# Simple Statistics: Data Relationships

This is part 4 of a 5 part series on Simple Statistics.

The metrics we’ve discussed so far are used to understand the nuances of a single variable. While that’s a great start to your analysis, you often also want to know how variables relate to one another, which the **covariance** and **correlation** tell you, so you can understand what actions you take impact others.

## Measures of relationship

The covariance and correlation are metrics that provide insight into the amount of linear¹ relationship between two variables. When these metrics are positive, that means that the variables move in the same direction—when one goes up, the other goes up as well. When the metrics are negative, the variables move in opposite directions—when one goes up the other goes down. When the metrics are close to zero, it means that there is not much of a mathematical relationship between the two variables.

The covariance is calculated by computing the difference between each variable’s observed value and that variable’s mean, multiplying these differences, and taking the mean². For example, suppose I want to know if there is a relationship between the amount each customer spends in my shop and the time of day (measured in hours since the store opened that day).
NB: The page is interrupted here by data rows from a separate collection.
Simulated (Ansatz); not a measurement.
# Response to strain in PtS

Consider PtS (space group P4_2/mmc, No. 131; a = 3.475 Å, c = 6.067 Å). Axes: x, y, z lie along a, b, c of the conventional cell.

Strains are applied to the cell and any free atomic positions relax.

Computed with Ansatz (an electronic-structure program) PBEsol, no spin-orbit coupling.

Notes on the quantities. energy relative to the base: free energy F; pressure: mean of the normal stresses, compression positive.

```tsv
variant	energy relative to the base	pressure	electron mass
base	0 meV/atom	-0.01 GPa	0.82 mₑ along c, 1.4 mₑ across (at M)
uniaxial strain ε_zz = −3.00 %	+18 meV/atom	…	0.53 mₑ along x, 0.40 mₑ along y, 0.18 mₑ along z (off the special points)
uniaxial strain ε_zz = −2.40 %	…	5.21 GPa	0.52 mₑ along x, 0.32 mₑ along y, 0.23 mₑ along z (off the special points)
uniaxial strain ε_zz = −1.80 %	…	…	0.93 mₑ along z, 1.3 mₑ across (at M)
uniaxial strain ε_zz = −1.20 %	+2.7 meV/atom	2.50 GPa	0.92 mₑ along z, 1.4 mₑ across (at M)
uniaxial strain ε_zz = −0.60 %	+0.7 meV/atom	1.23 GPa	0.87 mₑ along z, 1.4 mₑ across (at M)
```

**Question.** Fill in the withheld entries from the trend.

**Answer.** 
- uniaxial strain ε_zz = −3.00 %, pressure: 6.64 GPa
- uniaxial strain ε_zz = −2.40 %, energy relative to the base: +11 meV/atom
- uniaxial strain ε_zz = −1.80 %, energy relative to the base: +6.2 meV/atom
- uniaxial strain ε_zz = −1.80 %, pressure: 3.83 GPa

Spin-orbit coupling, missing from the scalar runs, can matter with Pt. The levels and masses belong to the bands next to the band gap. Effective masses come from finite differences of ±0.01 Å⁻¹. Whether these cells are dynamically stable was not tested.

Customer | Transaction ($) | Mean ($) | Difference ($) |
---|---|---|---|

Customer A | 52.87 | 84.58 | -31.71 |

Customer B | 50.06 | 84.58 | -34.52 |

Customer C | 61.34 | 84.58 | -23.24 |

Customer D | 49.23 | 84.58 | -35.35 |

Customer E | 43.24 | 84.58 | -41.34 |

Customer F | 250.71 | 84.58 | 166.13 |

Customer | Time Since Store Opening (hours) | Mean (hours) | Difference (hours) |
---|---|---|---|

Customer A | 0.75 | 3.96 | -3.21 |

Customer B | 1.00 | 3.96 | -2.96 |

Customer C | 3.00 | 3.96 | -0.96 |

Customer D | 5.50 | 3.96 | 1.54 |

Customer E | 6.50 | 3.96 | 2.54 |

Customer F | 7.00 | 3.96 | 3.04 |

Now we multiply the differences.

Customer | Difference ($) | Difference (hours) | Product |
---|---|---|---|

Customer A | -31.71 | -3.21 | 101.79 |

Customer B | -34.52 | -2.96 | 102.18 |

Customer C | -23.24 | -0.96 | 22.31 |

Customer D | -35.35 | 1.54 | -54.44 |

Customer E | -41.34 | 2.54 | -105.00 |

Customer F | 166.13 | 3.04 | 505.04 |

If we take the mean of the “Product” column, then we find the covariance to be 95.31 (note how Customer F’s transaction pulls the mean higher—this will be relevant tomorrow). From the positive sign of the value, we conclude that the size of the transaction goes up as the amount of time goes up. Though it’s hard to interpret the magnitude of 95.31 after all those calculations, plus its value is dependent on the measurement of the data. Suppose in my example, I measured the time since I opened by minutes instead of hours. The covariance jumps up to 5,718.71 even though the data did not really change.

That is where correlation comes in handy. If you divide covariance by the product of the standard deviation of each of the two variables, then you get a normalized value (*i.e.*, one that does not depend on the magnitudes) that is always between -1 and 1, called the correlation coefficient. The correlation coefficient is independent of the units of measurement—no matter whether I measure the time since open in hours or minutes, it is 0.51.

## Correlation is not causation

You’ve probably read or heard somewhere, “correlation does not imply causation” and seen examples of spurious correlation. This is just a reminder that there are lots of variables that can be related and you should consider many in your model before drawing conclusions.

[1] These metrics measure the linear relationship between variables. Even when covariance and correlation are close to 0, the variables could have a relationship, just not a linear one. [2] Similar to variance, there is a technical difference between the calculation if you are using the full population of data rather than a small sample of data.